New York, NY. 2014. A proposal for Affordable Housing in Chelsea
Brick Cladding on concrete block/ plank structure

This project grew out of the work we have been doing with the Friends of the 20th Park which we undertook after discovering that park site had been earmarked for affordable housing as part of the Hudson Yards development proposal. Rather than push city officials into an uncomfortable choice – open space OR affordable housing – we expanded the scope of our study to examine alternate housing sites.

We uncovered a city owned property around the corner from the park site, which sits unoccupied and derelict. The study went on to develop a comprehensive development scenario in which would bring both open space and affordable housing to the neighborhood.

The project utilizes economic concrete plank and block construction, and is clad in brick and infill glazing. Its elevations are structured with a grid of vertically oriented units that offer units operable floor to height windows. It is proportioned to be a third typology of elevation: one that is more open than neighboring brick residential buildings, yet more solid than a commercial glazed curtain walls. The calibration of the window proportion shields the apartments from direct western exposure – effectively creating a brise-soleil system out of the project’s core tectonics without relying on added-on shading elements.

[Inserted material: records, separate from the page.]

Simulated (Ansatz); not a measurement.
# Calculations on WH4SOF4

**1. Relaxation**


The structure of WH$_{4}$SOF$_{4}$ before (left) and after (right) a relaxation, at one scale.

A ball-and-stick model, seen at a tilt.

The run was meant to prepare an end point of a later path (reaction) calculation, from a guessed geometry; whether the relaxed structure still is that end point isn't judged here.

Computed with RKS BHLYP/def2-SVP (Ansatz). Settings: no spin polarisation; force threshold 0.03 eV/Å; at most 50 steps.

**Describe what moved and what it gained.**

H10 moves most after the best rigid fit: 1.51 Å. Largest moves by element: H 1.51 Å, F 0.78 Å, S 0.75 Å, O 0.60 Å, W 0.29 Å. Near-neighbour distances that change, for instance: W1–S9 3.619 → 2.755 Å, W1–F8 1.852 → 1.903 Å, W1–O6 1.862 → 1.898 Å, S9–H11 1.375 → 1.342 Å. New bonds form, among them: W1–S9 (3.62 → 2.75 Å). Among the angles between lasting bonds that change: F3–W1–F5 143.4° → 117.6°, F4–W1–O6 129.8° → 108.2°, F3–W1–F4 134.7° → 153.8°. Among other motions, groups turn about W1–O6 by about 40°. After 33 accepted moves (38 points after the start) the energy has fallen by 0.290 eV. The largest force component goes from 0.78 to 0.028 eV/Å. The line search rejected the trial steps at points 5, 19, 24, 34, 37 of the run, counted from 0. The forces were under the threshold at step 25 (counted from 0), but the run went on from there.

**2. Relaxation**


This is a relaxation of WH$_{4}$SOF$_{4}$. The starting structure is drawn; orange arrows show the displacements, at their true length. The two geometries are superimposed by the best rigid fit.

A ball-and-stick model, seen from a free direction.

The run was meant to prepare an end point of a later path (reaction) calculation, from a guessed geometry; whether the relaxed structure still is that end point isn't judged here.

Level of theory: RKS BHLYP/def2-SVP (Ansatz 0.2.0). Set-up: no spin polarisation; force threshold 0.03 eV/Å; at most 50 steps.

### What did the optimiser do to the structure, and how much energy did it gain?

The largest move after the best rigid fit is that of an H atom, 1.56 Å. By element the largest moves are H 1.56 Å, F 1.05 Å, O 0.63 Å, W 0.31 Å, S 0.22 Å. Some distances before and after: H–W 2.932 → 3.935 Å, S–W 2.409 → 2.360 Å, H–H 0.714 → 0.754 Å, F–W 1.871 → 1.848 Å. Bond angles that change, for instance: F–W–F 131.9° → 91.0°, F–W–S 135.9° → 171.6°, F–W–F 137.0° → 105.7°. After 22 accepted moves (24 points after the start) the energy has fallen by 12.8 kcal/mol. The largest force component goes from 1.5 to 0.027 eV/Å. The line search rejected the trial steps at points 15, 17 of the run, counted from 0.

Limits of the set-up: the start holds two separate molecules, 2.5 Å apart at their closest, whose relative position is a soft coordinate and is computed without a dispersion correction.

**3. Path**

The color of the bricks is modulated to fade from yellow in its south-west corner to deep red through an ombre pattern that wraps around the corner, playfully referencing the colors of neighboring buildings.

Housing Detail


We analyzed the site which is currently zoned as R 8-A with an FAR of 6.2. We studied the allowable area that can be built with the current zoning status and the benefits of Inclusionary Zoning bonuses. We further explored an alternative scenario that could be achievable through a ULURP.

The feasibility of the different scenarios was examined with test fits which incorporated detailed studies of unit mixes, apartment layouts, circulation and egress.

The site’s R 8-A zoning allows an FAR of 6.2 and a max height of 120’. We proposed that with an FAR of 8.3, we would be able to build out to the maximum height, while observing required setbacks, and provide a maximum of potential units.